Senior Isaac Noren is a four-year veteran of fantasy football. He currently manages five different fantasy football teams. 

He is able to balance fantasy football with his school work.

“It’s not hard setting up my lineups and picking up players from waivers, but it is tough to find time to negotiate trades, because that stuff takes a while,” Noren said.

Time management skills are a must as the stakes can be high. 

From friendly $5-$10 bets on the results of the season to more annoying punishments, fantasy football has it all. 

Noren noted the punishments that occur in his swim team league where he is the reigning champion.

“Steve Noah had to wear swim trunks to a three-hour winter break practice,” Noren said.

Senior Corey Pevitz is in his sixth year of playing fantasy football. His league uses embarrassment to promote competition.   

“The person who does the worst in the league has to wear an outfit (that the rest of the league chooses) to school,” Pevitz said.

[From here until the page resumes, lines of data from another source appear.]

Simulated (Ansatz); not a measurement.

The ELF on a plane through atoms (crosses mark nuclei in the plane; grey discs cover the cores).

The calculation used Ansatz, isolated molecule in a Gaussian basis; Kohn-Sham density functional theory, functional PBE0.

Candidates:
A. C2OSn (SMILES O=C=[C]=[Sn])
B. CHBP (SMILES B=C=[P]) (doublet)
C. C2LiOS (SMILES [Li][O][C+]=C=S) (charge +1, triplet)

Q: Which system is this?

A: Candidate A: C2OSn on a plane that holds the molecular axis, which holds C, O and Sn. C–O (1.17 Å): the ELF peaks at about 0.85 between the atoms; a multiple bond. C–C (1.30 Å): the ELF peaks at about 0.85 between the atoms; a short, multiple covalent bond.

Players and league managers show off their wit with team and league names.   

Word play is common. Pevitz’s team is named “Hooked on a Thielen,” after Minnesota Vikings wide receiver Adam Thielen and the ‘70s song “Hooked on a Feeling.” League names vary. “Adventures In Math” is Pevitz’s league, and is composed of players who all had math classes together. 

Not all fantasy football players started before high school. Senior Melanie Meier just started playing fantasy football.

“My friends wanted to do a league for fun and I had never done one before,” said Meier. “I’m still new to it, but it’s fun playing some of the guys and beating them.”